MaterializeInc / materialize

The Cloud Operational Data Store: use SQL to transform, deliver, and act on fast-changing data.
https://materialize.com
Other
5.72k stars 466 forks source link

Exchange write latency for read latency #13778

Open frankmcsherry opened 2 years ago

frankmcsherry commented 2 years ago

Feature request

Our approach to timestamp selection in ADAPTER has the opportunity to trade off between write latency and read latency.

At the moment, we have a single timestamp that increases. When writes are performed, they are performed at the current timestamp, which is then sealed. When reads are performed, they too are performed at the current timestamp, and must await the presentation of sealed data up through (and including) that timestamp.

This approach is "write-optimal" in that a write can always be applied at the very next timestamp. One can perform that write, and as soon as it is durable report it as such, as all subsequent reads will see this write (as they are at timestamps at least as large).

This approach is "read-pessimal" in that all reads must wait for the writes processed before it to become durable. This should make sense for writes "serialized" before it, but just because a write was received and processed before a read doesn't mean that it needs to be serialized before it.

Consider a different approach, where there are two timestamps, a read timestamp and a write timestamp, with the write timestamp greater than the read timestamp (by say a second). Writes are applied at the write timestamp, but do not immediately return; they await the read timestamp advancing to their write timestamp before returning. Reads are performed at the read timestamp, roughly one second before the write timestamp

The approach sacrifices write latency to benefit read latency. Reads occur and (in this example) the time at which they must read was sealed a second ago. That means we've given the system a second head start to make durable the writes associated with those times. On the other hand, writes have to sit around for a while, until the read timestamp advances (or until we force it forward and durably record this, sacrificing the lead that reads might have had).

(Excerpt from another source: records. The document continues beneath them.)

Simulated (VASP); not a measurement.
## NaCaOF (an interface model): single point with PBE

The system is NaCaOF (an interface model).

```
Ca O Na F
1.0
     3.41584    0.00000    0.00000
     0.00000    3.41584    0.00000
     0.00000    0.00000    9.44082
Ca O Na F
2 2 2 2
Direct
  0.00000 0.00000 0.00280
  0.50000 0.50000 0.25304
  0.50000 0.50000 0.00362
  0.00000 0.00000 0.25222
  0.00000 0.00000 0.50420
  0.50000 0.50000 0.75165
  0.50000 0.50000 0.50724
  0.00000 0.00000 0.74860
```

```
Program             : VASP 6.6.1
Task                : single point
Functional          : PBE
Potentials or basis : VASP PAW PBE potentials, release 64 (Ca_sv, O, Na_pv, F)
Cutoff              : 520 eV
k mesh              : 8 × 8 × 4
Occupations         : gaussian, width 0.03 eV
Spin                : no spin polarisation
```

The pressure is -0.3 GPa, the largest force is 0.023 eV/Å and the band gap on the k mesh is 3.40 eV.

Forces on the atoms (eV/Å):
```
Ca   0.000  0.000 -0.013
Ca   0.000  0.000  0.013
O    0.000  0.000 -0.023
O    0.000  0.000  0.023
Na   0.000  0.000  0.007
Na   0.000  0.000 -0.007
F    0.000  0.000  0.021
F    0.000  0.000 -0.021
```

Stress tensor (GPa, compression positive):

There are potentially other trade-offs, but it is worth intentionally choosing whether Materialize should be optimized for reads or for writes. I suspect the former, if I had to choose, and that our design prioritizes the latter instead is something we should perhaps reconsider!

Candidate acceptance criteria

We choose from one of:

  1. Reads against "up-to-date" inputs can respond immediately in STRICT SERIALIZABLE mode. Writes in to tables can take unbounded time to be applied; source data can be unboundedly stale. (the "up-to-date" caveat is meant to exclude dataflows that are in the process of hydration, in that their [since, upper) intervals do not track those of their inputs).
  2. Writes in to tables can always be applied "promptly", and source data are always relatively fresh. Reads in STRICT SERIALIZABLE mode may take unboundedly long, as a function of the propagation latencies for dataflow updates and the pattern of queries users make.
  3. A clearly articulated subset of reads can respond immediately in STRICT SERIALIZABLE mode. For example, at the moment we can immediately respond to reads from adapter-maintained tables. Views over these tables, and reads from other sources have no such guarantee. In exchange, writes in to tables are relatively prompt (not indefinitely delayed).
jkosh44 commented 2 years ago

One potential optimization we could make is to start tracking the most recent write timestamp for every table. Then when selecting a read timestamp, any timestamp in the range [most_recent_write_ts, global_ts] would be valid without sacrificing strict serializability. We could prioritize selecting an already closed timestamp.

maddyblue commented 2 years ago

Currently to make the sales demo fast we need to 1) create an index and 2) disable SS. This issue might remove the need for us to tell demo users to downgrade their txn level, which is a pretty bad look for a database. I guess that means I'm for prioritizing this issue!

frankmcsherry commented 1 year ago

One potential optimization we could make is to start tracking the most recent write timestamp for every table. Then when selecting a read timestamp, any timestamp in the range [most_recent_write_ts, global_ts] would be valid without sacrificing strict serializability. We could prioritize selecting an already closed timestamp.

I think this is true only for views over tables that do not include temporal filters. Certainly for common cases like SHOW TABLES; but we would want some care in the logic to be certain.

frankmcsherry commented 1 year ago

Comments from discussion:

  1. @benesch observes that if you are using RTR you want freshness optimized. If we collectively want to lean in to that, fresh by default, and speedy if toggled perhaps tracks the strict serializable thinking applies here as well (guarantees first, teach about performance).
  2. @frankmcsherry observes that in the read optimized case users of the shallow views are penalized by the mere existence of the deeper views, which they do not use. This has a bad feeling to it, vs the freshness optimized case where only the users of the deep views are penalized for using the deep views (and only when used; not for their existence).
  3. A lot of these trade-offs might vanish with session timelines (https://github.com/MaterializeInc/materialize/issues/14052).